Film music is a funny thing. Sitting down to listen to The Bourne Identity, the latest score from British composer John Powell, I fully expected to hate it. Electronics, synthesizers, drum loops, very little in the way of an orchestral palette – all the things I generally dislike about certain types of score are in place here. But, much to my own surprise, I didn’t hate it at all – it actually entertained me for much of its running length, and left me marveling at the deftness of Powell’s MIDI programming and electronic inventiveness.

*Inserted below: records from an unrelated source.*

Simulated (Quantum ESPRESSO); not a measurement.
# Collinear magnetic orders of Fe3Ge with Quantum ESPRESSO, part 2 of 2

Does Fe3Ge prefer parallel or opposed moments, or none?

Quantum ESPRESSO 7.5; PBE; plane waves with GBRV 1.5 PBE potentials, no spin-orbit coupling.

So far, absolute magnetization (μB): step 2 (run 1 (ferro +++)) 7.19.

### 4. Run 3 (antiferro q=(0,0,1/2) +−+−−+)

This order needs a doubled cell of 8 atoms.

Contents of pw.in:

The Bourne Identity is a hi-tech spy thriller based on the best-selling novel by Robert Ludlum, directed by Doug Liman, whose previous efforts included the Las Vegas buddy movies Swingers and Go. Matt Damon stars as the eponymous Jason Bourne, a CIA assassin who, after a secret mission goes badly wrong and he is left for dead, wakes up to find himself floating in the ocean, and with no memory of his past. Desperately trying to piece together his personal history, and surprised to find himself proficient in deadly combat situations, Bourne hooks up with German beauty Marie Kreutz (Franka Potente), who offers to drive him back to his home in Paris. Once there, however, Bourne suddenly finds himself a target for assassination himself – at the hands of his former boss, CIA man Ted Conklin (Chris Cooper) – and sets about trying to find out who wants him dead, and why. And thus begins a deadly game of cat-and-mouse across the length and breadth of Europe, filled with car chases, action sequences, and a great deal of mystery and espionage.

I was going to begin this review by restating the strange phenomenon of John Powell and the fact that, with the exception of Evolution last year, he has generally failed to impress me as a solo composer. When he hooks up with fellow Media Ventures graduate Harry Gregson-Williams, as he did on Chicken Run, Shrek and others, he suddenly becomes brilliant – but, yet again, my argument has been nullified by the fact that The Bourne Identity is really rather good, and much more impressive than Face/Off, probably the closest previous Powell score in terms of tone and style.

Having already stated that The Bourne Identity is 90% electronic, the first cue – ‘Main Titles’ – is actually predominantly orchestral, building from a shadowy bassoon solo into a dark, moody theme which is recapitulated in the second track, ‘Bourne Gets Well’, and in a fuller version in both ‘Jason’s Theme’ and the vocally enhanced ‘The Bourne Identity’ later in the score. Nevertheless, the opening is something of a red herring, for as soon as ‘Treadstone Assassins’ kicks in, it becomes pads and loops all the way, with an occasional string backing and a few acoustic percussion overdubs to keep the sound fresh and alive. The bassoon theme does re-occur occasionally in different settings in subsequent cues – it plays as a string counterpoint in ‘At the Bank’ – and there are a couple of funky electric guitar solos thrown in for good measure too, but on the whole the action is thrust forward by Powell’s cache of synthesizers.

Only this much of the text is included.